In addition, not only is there a prevention of longitudinal expansion between the housing sections 13, 13′ which are made, for example, of aluminum and the shafts 1, 2, 3 which are made of steel, but also, due to the elastic mounting in all three axial directions, the load alternation that can lead to axial displacement is also dampened. The round rods 14, 14′ can be adjustable for length, in order to adjust the bearing position of the mountings of the transmission input shaft 1, the main shaft 2, and the countershaft.

In this way complete decoupling of the transmission prevents noise and vibration of the gearwheel set 5 from the countershaft transmission to the housing sections 13, 13′ via the bearings and the shifting device.

In contrast to FIG. 1, FIG. 2 depicts another shifting device. The shifting device depicted in FIG. 2 comprises shift rails 18 that are actuated by shift levers in a known manner, in order to realize desired gear ratios in the transmission. The ends of the shift rails 18 are displaceably mounted on the bearing brackets 7, 8. Sliding guides 20, 20′ are provided for this purpose. The shift levers 19 are retained by the connecting element for the connection of the two bearing brackets 7, 8. A plate 21 is used as a connecting element in the embodiment shown in FIG. 2. The shift levers 19 are rotatably mounted by means of hexagon bolts 22 which are screwed into the plate 21 so that the hexagon bolts 22 form the pivotal point for the levers 19.

The two bearing brackets 7, 8 are curved at the ends so that the curved ends are held respectively in the recesses 15, 15′; 16, 16′ in the wall of the housing 13. For this purpose, the recesses 15, 15′; 16, 16′ also contain the damping element 17. In order to center the bearing arrangement in the housing 13, the bearing bracket 8 is fixed inside the recess 16′ of the housing 13 by means of a riveted bolt 24.

FIG. 3 is a partial view of an output-side bearing of a so-called range transmission. With this arrangement the main shaft 2 is coupled to a range group as a planetary gear train. For this purpose the sun gear 25 is connected to the main shaft 2. The spider shaft or, as the case may be, the planet carrier is formed by the transmission output shaft 6.

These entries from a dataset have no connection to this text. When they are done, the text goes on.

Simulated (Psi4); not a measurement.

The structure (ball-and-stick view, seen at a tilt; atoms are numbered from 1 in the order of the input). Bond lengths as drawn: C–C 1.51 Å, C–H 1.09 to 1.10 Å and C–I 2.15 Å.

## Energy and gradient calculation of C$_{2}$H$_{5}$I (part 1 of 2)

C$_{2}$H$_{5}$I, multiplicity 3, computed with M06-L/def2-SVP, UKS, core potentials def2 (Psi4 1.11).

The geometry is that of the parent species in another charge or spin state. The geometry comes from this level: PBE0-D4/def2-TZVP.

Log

In order to realize a gear ratio from the transmission input shaft 1 to the transmission output shaft 6, the ring gear 26 is connected to the housing 33. The ring gear 26 engages the planet gears 32. In order to support this so-called GP reaction on the housing 33, a coupling body 27 is provided as a support point. In the inventive transmission the coupling body 27 is connected with the housing 33 by means of a bearing carrier 28 of the transmission output shaft via an additional damping element 29.

For this purpose, the bearing carrier 28 of the roller bearing 30 of the transmission output shaft 6 is attached to the coupling body 27 of the GP reaction by means of retaining bolts 31, 31′ in the associated retaining collet 23, 23′ of the housing 33. Each retaining collet 23, 23′ is lined with the additional damping element 29, in order to enable complete decoupling of the output-side bearing of the transmission output shaft 6, as well as the range group that is also coupled to the main shaft 2. The damping element 29 is also made of an elastic material or similar.

REFERENCE CHARACTERS

• 1 Transmission input shaft
• 2 Main shaft
• 3 Countershaft
• 4 Constant wheels
• 5 Gearwheel set
• 6 Transmission output shaft
• 7 Input-side bearing bracket
• 8 Output-side bearing bracket
• 9 Actuating rod
• 10 Shift fork
• 11, 11′ Collet
• 12, 12′ Tapered roller bearing
• 13, 13′ Housing, housing section
• 14, 14′ Round rod
• 15, 15′ Recess
• 16, 16′ Recess
• 17 Damping element
• 18 Shift rail
• 19 Shift lever
• 20, 20′ Sliding guide
• 21 Plate
• 22 Hexagon bolt
• 23, 23′ Retaining collet
• 24 Bolt
• 25 Sun gear
• 26 Ring gear
• 27 Coupling body
• 28 Bearing carrier
• 29 Additional damping element
• 30 Roller bearing
• 31, 31′ Retaining bolt
• 32 Planet gears
• 33 Housing

Claims

1-16. (canceled)

17. A transmission having a housing (13, 13′, 33) in which at least first and second shafts (1, 2), for adjusting a desired gear ratio, are coupled by a gearwheel set, the first and the second shafts (1, 2) being mounted by bearing brackets (7, 8) inside the housing (13, 13′, 33), andthe bearing brackets (7, 8) being mounted by at least one damping element (17) for damping noise and vibration of the housing (13, 13′, 33), anda shifting device, which adjusts the gear ratio, being affixed to at least one of the bearing brackets which is decoupled from the housing (13, 13′, 33).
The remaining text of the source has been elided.